Recession meme: college is optional?

Will the middle class dream of a college education be a victim of the Recession?

Will the middle class dream of a college education be a victim of the Recession?

I’ve always found the notion of memes fascinating– discrete ideas that replicate and spread and mutate between individuals and groups. I’m always on the lookout for new memes that are racing across the cultural landscape (at least here in the U.S.) and think I’ve spotted a good candidate. Call it “college optional.” Its basically the notion that the long-treasured middle class dream of a college education for our children now has a big set of brackets around it, meaning “if.” College if you can afford it (and many white collar families no longer can). College if it will actually provide your kids with skills that they need to get and keep a well paying job. College if the states and the Federal government continue to subsidize the costs of liberal arts education and support the type of academic work and study that’s become the norm in the U.S.

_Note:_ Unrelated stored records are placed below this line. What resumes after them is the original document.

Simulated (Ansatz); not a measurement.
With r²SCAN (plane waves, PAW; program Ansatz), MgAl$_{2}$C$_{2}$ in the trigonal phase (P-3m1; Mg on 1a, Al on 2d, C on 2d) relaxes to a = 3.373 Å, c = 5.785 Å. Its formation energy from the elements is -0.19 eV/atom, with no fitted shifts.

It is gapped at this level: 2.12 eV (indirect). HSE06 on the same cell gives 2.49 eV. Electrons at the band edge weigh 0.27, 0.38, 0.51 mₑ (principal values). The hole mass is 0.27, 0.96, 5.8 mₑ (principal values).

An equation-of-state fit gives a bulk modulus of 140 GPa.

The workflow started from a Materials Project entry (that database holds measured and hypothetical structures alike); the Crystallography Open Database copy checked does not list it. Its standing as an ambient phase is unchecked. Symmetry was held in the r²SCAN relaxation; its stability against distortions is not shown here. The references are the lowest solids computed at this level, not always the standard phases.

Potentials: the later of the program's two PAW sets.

These are a lot of if’s which is probably why you’re starting to see folks wondering (aloud) whether the kind of college education that our colleges and universities offer and that most middle class parents have dreamed of for their kids isn’t slipping out of reach. Given that its slipping out of reach, I guess its natural (or at least comforting) to wonder whether its really what’s best for our kids, anyway.

The latest voice trumpeting the “college optional” meme is the Wall Street Journal, where Sue Shellenbarger has  an article today titled “Rethinking Price and Value When Picking a College.” Her thesis: the economic dislocation caused by the global recession, coupled with skyrocketing costs of tuition at private colleges and universities (total costs up 67% at private colleges in the last decade and 84% at public universities) are forcing parents and their children to lower their horizons, and to question the real value of a degree from an “elite” university. Price consciouness reigns, families are spending less on education and state schools and community colleges are seeing burgeoning demand.

There are other voices as well.

  • NPR was just the latest outlet (after NYT,  CSmonitor.com and others) to profile Matthew Crawford, the author of Shop Class as Soul Craft, a book that preaches the virtues of working with your hands and actually learning hard skills as opposed to the soft skills common in our knowledge based economy. Crawford warns about an education monoculture in the U.S. that has deprived our economy of the skilled labor it needs to grow and succeed.
  • A friend (and B2 reader) pointed me to an opinion piece by Meagan Francis on Babble.com (NOTE: link was broken when I tried it. Hopefully it will work by the time you do) about her intention to _not_ help her kids pay for college (while being supportive in other ways). Her thesis: a four year liberal arts education may not be the best preparation for the work world, while many graduating High School seniors aren’t ready to take their studies seriously anyway (so why pay for it).
  • Yet another friend pointed me (via Facebook) to this article from insidehighered.com about the ways in which California’s budget crisis threatens the state’s long-treasured public university system. There’s more at question than just class sizes or programming choices: the role that higher ed plays in nurturing California’s economy (and the national economy) is really being questioned. One quote from Jack Miles, an English prof at UC Irvine struck me:

    “There are always people who call it frills and say ‘Who needs that? Who needs a symphony? Who needs a library?’ Those voices will always be around, and they become more compelling at a time of triage.… You may think that if you just provide the basics for everybody all will be fine, and you can skip the frosting on the cake. It may not actually work that way. It may be that you have to spend some money at the top,”
    he said.

Indeed, affordable, high quality public (and private) higher education has been a pillar of the American middle class since the 1940s, when the GI Bill sent millions of veterans to college after they served. As we all know, the original GI Bill was far more generous than what’s been offered more recent generations of soldiers: liberal in its definition of qualifying education programs and generous in its reimbursement of costs related to obtaining that education. My father — the youngest of six children and the only one to attend college (BC, as it turns out) did so on the GI Bill and still talks about what a great deal it was: paying a full ride at BC and putting some money in his pocket to take his girlfriend (now my mother) down to NYC to see some jazz, to boot.  Not such a bad thing.  A new take on the GI Bill, signed into law a year ago, is due to take effect on August 1 and should expand education benefits to soldiers who complained that the existing program often fell pitiously short of covering the costs of a college education.

The debate about what kind of education to offer our children filters down to towns like Belmont, as well, as we consider  how best to prepare them for what comes next — whether that be a two or four year college, or something else. As budget constraints threaten the ability of Belmont’s Public Schools to deliver the same kinds of services and classes that we consider core to our mission, look for a very similar debate to crop up about whether preparing the vast majority of students to enter four year colleges is what Belmont should be doing (and paying for).